Grimeborn Opera launches its summer season with Alison Thorman’s Violetta, her reduction of Verdi’s La traviata, which also marked Opera Allegra’s debut at last year’s Edinburgh Fringe. It runs for ninety minutes straight through, and gives the two leads the chance to showcase their talents in familiar numbers. Reverting to Verdi’s first title, the abridgment reminds that the smaller roles are there mainly to put Violetta into context as a kept/bought woman and to keep you waiting for the big arias – and it also assumes the audience’s familiarity with the original.
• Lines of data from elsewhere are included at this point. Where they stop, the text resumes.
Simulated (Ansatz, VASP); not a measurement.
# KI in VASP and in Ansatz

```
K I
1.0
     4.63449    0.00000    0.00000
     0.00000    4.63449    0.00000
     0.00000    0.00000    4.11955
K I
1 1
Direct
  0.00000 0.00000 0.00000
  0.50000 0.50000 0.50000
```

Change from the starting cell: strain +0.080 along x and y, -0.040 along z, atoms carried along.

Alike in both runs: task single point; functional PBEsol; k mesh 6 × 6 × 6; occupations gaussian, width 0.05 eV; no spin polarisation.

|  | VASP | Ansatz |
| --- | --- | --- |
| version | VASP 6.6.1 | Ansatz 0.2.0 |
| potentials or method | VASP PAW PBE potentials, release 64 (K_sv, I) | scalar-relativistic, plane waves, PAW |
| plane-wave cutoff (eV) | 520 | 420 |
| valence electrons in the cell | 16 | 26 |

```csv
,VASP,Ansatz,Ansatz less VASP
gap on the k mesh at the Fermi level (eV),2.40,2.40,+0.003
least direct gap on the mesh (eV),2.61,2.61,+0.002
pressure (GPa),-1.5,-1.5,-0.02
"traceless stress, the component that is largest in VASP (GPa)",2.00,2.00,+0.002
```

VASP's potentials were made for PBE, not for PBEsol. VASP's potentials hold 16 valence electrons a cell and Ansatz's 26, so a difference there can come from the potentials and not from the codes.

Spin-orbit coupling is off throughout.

However, the abridgment isn’t so fierce that there isn’t space for a couple of directorial adjustments (presumably from Thorman). The first/lesser one is the use of Erik Satie’s erotic song ‘Je te veux’ (I desire you) as a prelude to Verdi’s Prelude, a tender waltz about the plaisirs et chagrins d’amour. The second/much bigger one changes the role of Alfredo’s father Giorgio to Alfredo’s mother, which carries any number of implications to do with Alfredo’s upbringing, alongside Mère Germont’s pragmatic appraisal about her son’s unsuitable attachment. Thorman, looking like a figure out of a Seurat painting, plays her as a matriarch used to getting her own way, while incidentally pointing out that emotional blackmail transcends gender boundaries. Violetta and the Mother’s duet in the Satie also implies a slant of feminist solidarity, even though the original usually trumpets it loud and proud.
It looks as though the team at the Arcola’s small Studio 2 is the same as for the Edinburgh premiere, and if Thorman was responsible for the casting, she has done well by Loretta Hopkins and Ben Leonard. Hopkins perhaps overdoes the coquettishness in her first meeting with Alfredo, but her sumptuous, solid soprano fills the space, her coloratura is agile and expressive, she looks good in her various quick-change nineteenth-century costumes, and she stripped her character bare in the scene with Mother, Thorman imposing her will in a finely managed Provence song. Ben Leonard (in the process of changing his professional name to Ben Smith) has a ringing Italianate tenor of considerable power and ardour, he is usefully personable, and his acting gets straight to the passionate point.
Simon Howat’s fluency at the piano is impressively stylish and suits the space, William Green’s adroit conducting makes the reduction seem almost spacious, and Martin Berry's staging (basically a chaise-longue) successfully creates its own terms.